This text of 251 So. 2d 650 (Winzer v. Lewis) is published on Counsel Stack Legal Research, covering Louisiana Court of Appeal primary law. Counsel Stack provides free access to over 12 million legal documents including statutes, case law, regulations, and constitutions.

Bluebook
Winzer v. Lewis, 251 So. 2d 650 (La. Ct. App. 1971).

Opinion

251 So.2d 650 (1971)

C. D. WINZER et al., Plaintiffs-Appellants,
v.
Earl LEWIS, Jr., et al., Defendants-Appellants.

No. 11648.

Court of Appeal of Louisiana, Second Circuit.

June 22, 1971.
Rehearing Denied September 8, 1971.
Writ Refused October 28, 1971.

*652 Shaw & Shaw, by W. M. Shaw, Homer, for plaintiffs-appellants.

Johnston, Johnston & Thornton, by James J. Thornton, Jr., for Billy R. Bibby, defendant-appellant.

Joseph R. Bethard, Shreveport, for Earl Lewis, Jr., defendant-appellant.

Before BOLIN, HEARD and HALL, JJ.

BOLIN, Judge.

This suit stems from a head-on collision between a Ford sedan, owned and operated by C. D. Winzer, and a Ford pickup truck, owned by Billy R. Bibby and driven by his employee, Earl Lewis, Jr. Lewis was alone in his truck but Winzer was accompanied by his wife, Helen, and infant daughter, Tammy Denise. Winzer received serious personal injuries and his wife and daughter were killed. Following a lengthy trial Winzer was awarded judgment for substantial amounts against Lewis, Bibby and the latter's insurer, Travelers Indemnity Company. The demands against Stonewall Insurance Company, the alleged insurer of Lewis, were rejected and there has been no appeal from this portion of the judgment. Travelers has paid its policy limits, but Lewis and Bibby have appealed. Winzer has answered their appeal and has also appealed devolutively seeking an increase in the awards.

The accident occurred near Homer, Louisiana, on a 2-lane blacktop highway at approximately 1:15 a. m. on May 5, 1968. The night was dark but the weather was good. Lewis was driving his truck south and Winzer was proceeding in a northerly direction. Just before reaching the point of impact Winzer had driven his car up a rather long, fairly steep hill and had rounded a sharp curve to his right when he suddenly was confronted with the on-coming Lewis vehicle traveling on the wrong side of the road. As soon as the pickup became visible to Winzer, and he realized it was on his side of the highway, he applied his brakes but the vehicles collided head-on. Blood samples were taken from both Winzer *653 and Lewis. An analysis of Lewis' blood sample, performed several hours after the accident by Dr. Willis Butler, reflected a blood-alcohol content of 0.19½%. Dr. Butler, former coroner of Caddo Parish and a well-known expert on alcohol-blood analyses, testified Lewis was intoxicated. The analysis of Winzer's blood showed only a trace of alcohol, which was termed by Dr. Butler as being of no consequence.
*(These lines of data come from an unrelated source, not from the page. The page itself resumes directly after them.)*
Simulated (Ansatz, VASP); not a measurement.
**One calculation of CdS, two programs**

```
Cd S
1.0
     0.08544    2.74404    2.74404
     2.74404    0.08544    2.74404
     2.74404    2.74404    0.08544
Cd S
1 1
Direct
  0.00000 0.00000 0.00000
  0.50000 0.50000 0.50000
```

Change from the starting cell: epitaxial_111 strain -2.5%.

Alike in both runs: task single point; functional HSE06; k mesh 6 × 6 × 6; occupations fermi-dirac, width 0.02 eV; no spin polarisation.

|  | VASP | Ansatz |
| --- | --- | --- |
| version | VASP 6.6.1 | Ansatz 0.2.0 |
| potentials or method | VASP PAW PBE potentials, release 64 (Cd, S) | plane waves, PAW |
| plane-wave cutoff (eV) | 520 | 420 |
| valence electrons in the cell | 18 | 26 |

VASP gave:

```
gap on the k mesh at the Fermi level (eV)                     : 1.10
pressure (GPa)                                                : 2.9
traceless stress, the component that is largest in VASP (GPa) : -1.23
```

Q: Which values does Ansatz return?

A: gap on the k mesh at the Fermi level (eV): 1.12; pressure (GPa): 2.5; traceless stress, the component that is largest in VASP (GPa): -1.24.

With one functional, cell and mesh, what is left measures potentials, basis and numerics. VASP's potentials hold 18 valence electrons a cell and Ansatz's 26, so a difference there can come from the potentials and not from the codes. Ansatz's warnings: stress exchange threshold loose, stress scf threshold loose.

The lower court found the accident was caused by the negligence of Lewis in driving on the wrong side of the road while in a drunken condition. It further found Winzer free from contributory negligence. These findings have not been seriously questioned on appeal and we find the record supports such conclusions.

Briefly stated, the issues on appeal are:

1. Whether Bibby is liable in solido with his employee for either of the following reasons:
(a) Lewis was acting within the course and scope of his employment at the time of the accident.
(b) Bibby was at fault in entrusting the pickup truck to his employee, and such fault was a cause of the accident.
2. Are the amounts of the awards adequate?
3. Was the trial court correct in assessing interest at the rate of 5% per annum from judicial demand until August 20, 1970, and 7% thereafter until paid?

In order to put the case in its proper perspective and to facilitate the orderly disposition of the above issues, we shall relate the facts and background as we find them.

Billy R. Bibby, d/b/a Bibby Construction Company, was in the land-clearing and dirt-moving business, necessitating the use of bulldozers. In December, 1967 he employed Lewis primarily as a bulldozer operator and also as a general handyman. When Lewis first began his employment he drove to and from work in a 1953 Chevrolet which he owned. On January 5, 1968 Bibby acquired the 1965 model pickup truck which was involved in the accident made the basis of this suit. During this same month Lewis sold his Chevrolet to C. L. Brazill. The sale of the Chevrolet by Lewis was denied by the latter, but we find it to be a fact.

Soon after Lewis sold his Chevrolet, Bibby began allowing Lewis to use the truck for transportation to and from work. Lewis did not have a Louisiana driver's license, it having been revoked after his conviction for drunken driving. The evidence is conflicting as to whether Bibby was aware of this fact when he first entrusted the pickup truck to Lewis. However, the record convinces us Bibby instructed Lewis, from the time he began using the truck, not to drive it on the main highways but to use the back roads, and not to drive it in to town unless Lewis' daughter was driving.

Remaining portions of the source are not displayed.